Scientists stop calling out to comet lander
Berlin — European scientists said Friday that they have stopped sending commands to the Philae space probe, which became the first to touch down on a comet more than a year ago.
The German Aerospace Center, or DLR, said it last made contact with the lander July 9, but efforts since then have failed. Conditions on comet 67P/Churyumov-Gerasimenko have become so cold — falling below minus 292 Fahrenheit at night — that the washing-machine-sized probe couldn’t function.
“Unfortunately, the probability of Philae re-establishing contact with our team at the DLR Lander Control Center is almost zero, and we will no longer be sending any commands,” said Philae project manager Stephan Ulamec. “It would be very surprising if we received a signal now.”
The probe’s landing in November 2014 didn’t go entirely as planned: Philae was unable to tether itself to the icy surface of 67P and bounced off the surface three times before coming to rest near a cliff where its solar panels received less sunlight than hoped.
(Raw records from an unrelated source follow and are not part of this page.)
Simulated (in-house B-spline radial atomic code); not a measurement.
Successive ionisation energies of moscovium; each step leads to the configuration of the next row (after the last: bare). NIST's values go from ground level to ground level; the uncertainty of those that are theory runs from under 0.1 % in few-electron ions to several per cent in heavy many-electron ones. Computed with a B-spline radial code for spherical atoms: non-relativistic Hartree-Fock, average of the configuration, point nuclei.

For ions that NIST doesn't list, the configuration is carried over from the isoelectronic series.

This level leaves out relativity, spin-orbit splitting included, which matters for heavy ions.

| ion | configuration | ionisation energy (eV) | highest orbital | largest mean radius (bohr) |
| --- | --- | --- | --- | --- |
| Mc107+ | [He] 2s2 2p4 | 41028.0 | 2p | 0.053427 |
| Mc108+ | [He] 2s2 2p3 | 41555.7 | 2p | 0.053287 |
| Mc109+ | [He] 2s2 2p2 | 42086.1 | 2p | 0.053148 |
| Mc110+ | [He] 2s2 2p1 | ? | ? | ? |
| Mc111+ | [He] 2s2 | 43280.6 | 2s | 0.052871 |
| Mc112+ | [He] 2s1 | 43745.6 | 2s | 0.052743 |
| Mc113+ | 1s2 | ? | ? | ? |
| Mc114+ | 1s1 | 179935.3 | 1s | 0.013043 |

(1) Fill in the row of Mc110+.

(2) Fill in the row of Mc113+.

Still, before it stopped communicating Philae sent back reams of data about the comet that scientists will spend years analyzing, DLR said.
The mother craft Rosetta will continue to carry out scientific measurements in orbit around 67P until September, when it will be steered to land on the comet’s surface as well.
The comet is currently some 138 million miles from Earth, between the orbits of Mars and Jupiter.